Three months left and counting down….

European derivatives users are keenly waiting to discover what derivatives products are likely to be subject to the first clearing mandates, with the European Securities and Markets Authority (ESMA) expected to release its first consultation paper on the topic within weeks.

The process picked up steam back in March, when Swedish clearer Nasdaq OMX was authorized as a central counterparty (CCP) under the European Market Infrastructure Regulation. From the moment ESMA was notified of the approval by the Swedish regulator on March 18, the clock started ticking on a six-month window for ESMA to conduct a public consultation and submit draft regulatory technical standards to the European Commission (EC) for each authorized class of derivatives product it recommends for a clearing mandate.
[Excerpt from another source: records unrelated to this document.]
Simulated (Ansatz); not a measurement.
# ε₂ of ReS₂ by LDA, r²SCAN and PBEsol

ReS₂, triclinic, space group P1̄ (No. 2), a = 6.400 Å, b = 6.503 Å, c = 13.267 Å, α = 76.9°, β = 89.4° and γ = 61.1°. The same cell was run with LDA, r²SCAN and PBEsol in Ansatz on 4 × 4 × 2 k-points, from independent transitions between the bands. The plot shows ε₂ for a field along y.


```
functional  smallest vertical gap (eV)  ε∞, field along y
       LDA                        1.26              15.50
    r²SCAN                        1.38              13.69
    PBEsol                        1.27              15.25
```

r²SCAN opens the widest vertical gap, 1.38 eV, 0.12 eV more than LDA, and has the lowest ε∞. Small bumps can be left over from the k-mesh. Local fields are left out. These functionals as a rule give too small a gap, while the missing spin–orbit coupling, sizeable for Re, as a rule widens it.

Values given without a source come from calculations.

Since then, four other over-the-counter derivatives clearing houses have been authorized – most recently, LCH.Clearnet Ltd on June 12 – and the current thinking is that ESMA will group together the products it thinks may be suitable for the first clearing obligations, possibly into a single consultation to begin shortly. Furthermore, while the derivatives classes so far authorized for clearing across the five CCPs include interest rate, foreign exchange, equity, credit and commodity derivatives, it is anticipated that ESMA will prioritize the most liquid interest rate and index credit derivatives classes in the first instance.

That approach would seem to make sense, given the six-month window for ESMA to hand its rules to the EC for endorsement is rapidly disappearing. Already, the time set aside for the industry to respond to the consultation is likely to be limited – the first post-consultation draft regulatory technical standards are due to be handed to the EC in less than three months. Those rules will then be reviewed by the EC before being handed to the European Parliament and Council of the European Union for approval.

The good news is that the products likely to be proposed for mandatory clearing first are those where there is already a high level of voluntary clearing and where there is an existing clearing obligation in the US – in other words, the instruments the industry is most familiar with clearing. That may help smooth the consultation process.

But there is still uncertainty about the detail of how the first mandates will be implemented in Europe, meaning every second given to the short consultation process will count.

Frontloading is one such issue where much of the detail will only be spelt out in the consultation paper. ESMA proposed a possible approach in a letter to the EC on May 8, in which the frontloading obligation – the requirement to retrospectively clear existing trades once the clearing mandates begin – would only apply for transactions that occur from the time the regulatory technical standards come into force until the end of any phase-in.

This proposed methodology removes much of the uncertainty that had previously existed, but doesn’t completely eliminate the pricing complexities for end-users during the phase-in period. The switch from non-cleared to cleared would come with an array of potential fee, capital, funding and discount-rate implications, all of which would need to be considered and understood at the inception of any trade during the frontloading period. End-users would also need to find clearing members to commit to clearing at a certain point in the future, which some may be unwilling to do. The fact the date of the switch to clearing would be known in advance under the May 8 ESMA proposal makes that calculation slightly less complicated, but there are still a number of variables that would need to be considered.

Ultimately, the minimum remaining maturity – a level to be set by ESMA that will allow contracts with a time to maturity below this threshold to avoid the frontloading requirement – will be critical in determining the impact. But this will only be fleshed out in the regulatory technical standards. The hope is that market participants will have enough time to absorb, understand and comment on the implications.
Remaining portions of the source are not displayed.